The bill provides targeted, sizable tax breaks to qualifying domestic pass‑through manufacturers to encourage onshoring and investment, at the cost of reduced federal revenue, added compliance complexity, and benefits that are likely concentrated among business owners rather than broadly shared with workers.
Qualifying domestic pass-through manufacturers (small-business owners) receive a larger QBI deduction (30% rate and 100% wage/owner limitation), directly lowering their federal tax burden and increasing after-tax profits.
Manufacturers that attribute ≥20% of COGS to U.S. labor/overhead get stronger tax incentives to onshore production, likely encouraging U.S. manufacturing activity and preserving/creating jobs in affected communities.
Increased tax advantages make domestic manufacturing pass-throughs more attractive to investors, which can boost capital investment and support longer-term job growth in those sectors.
Expanding deductions for qualifying businesses reduces federal tax revenue, which could increase deficits or require cuts to federal programs.
The bulk of the benefit is likely to accrue to higher‑income pass-through owners rather than rank‑and‑file workers, concentrating gains among business owners.
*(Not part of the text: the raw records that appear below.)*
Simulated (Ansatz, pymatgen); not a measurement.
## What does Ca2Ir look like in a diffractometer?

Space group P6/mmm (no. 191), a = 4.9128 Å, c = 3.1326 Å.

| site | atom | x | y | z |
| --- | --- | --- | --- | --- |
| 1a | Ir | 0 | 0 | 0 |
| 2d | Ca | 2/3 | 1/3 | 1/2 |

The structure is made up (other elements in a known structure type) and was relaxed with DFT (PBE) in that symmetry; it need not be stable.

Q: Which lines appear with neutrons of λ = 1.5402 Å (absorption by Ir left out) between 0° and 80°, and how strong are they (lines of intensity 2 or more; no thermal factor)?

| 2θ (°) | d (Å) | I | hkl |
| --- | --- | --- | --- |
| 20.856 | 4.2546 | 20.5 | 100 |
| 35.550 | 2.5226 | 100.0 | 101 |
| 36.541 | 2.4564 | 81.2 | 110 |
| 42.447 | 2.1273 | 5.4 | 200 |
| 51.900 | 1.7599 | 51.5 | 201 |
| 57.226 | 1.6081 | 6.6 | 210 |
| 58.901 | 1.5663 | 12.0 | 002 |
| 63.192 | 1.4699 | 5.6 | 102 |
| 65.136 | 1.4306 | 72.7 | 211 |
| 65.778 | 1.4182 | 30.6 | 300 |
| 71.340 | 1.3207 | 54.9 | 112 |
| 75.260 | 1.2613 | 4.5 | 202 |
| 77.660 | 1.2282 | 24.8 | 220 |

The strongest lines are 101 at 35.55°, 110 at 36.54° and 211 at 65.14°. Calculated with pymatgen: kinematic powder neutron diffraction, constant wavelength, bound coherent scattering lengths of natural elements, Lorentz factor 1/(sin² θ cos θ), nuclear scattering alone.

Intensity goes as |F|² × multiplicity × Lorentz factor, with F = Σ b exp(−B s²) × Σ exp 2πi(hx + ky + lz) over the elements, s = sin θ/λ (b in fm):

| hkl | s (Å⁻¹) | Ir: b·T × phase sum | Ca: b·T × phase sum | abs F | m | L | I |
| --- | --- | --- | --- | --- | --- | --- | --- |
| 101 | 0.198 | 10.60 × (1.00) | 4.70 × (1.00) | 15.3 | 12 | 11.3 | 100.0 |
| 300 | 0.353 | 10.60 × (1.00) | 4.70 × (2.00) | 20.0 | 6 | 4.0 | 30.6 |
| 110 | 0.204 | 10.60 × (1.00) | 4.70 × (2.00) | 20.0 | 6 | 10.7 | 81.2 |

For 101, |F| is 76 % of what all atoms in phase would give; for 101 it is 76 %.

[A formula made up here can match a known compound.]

The new definitions, allocation rules, and required Treasury regulations create added complexity and compliance costs for taxpayers and administrative burden for the IRS.
Based on analysis of 2 sections of legislative text.
Boosts the QBI deduction to 30% and raises the wage/owner limit to 100% for taxpayers meeting new domestic manufacturing tests tied to U.S. labor in COGS.
Official title: To amend the Internal Revenue Code of 1986 to enhance the qualified business income deduction for domestic manufacturers, and for other purposes.
Introduced May 12, 2026 by Carol Devine Miller · Last progress May 12, 2026
Creates a targeted tax preference that boosts the qualified business income (QBI) deduction for businesses that qualify as "qualified domestic manufacturers." It raises the QBI deduction rate from 20% to 30% for those taxpayers, increases the wage/owner limit from 50% to 100% for computing the deduction, defines criteria tying qualification to U.S. labor and overhead in cost of goods sold, and directs Treasury to write implementing regulations. Changes apply to tax years beginning after December 31, 2025.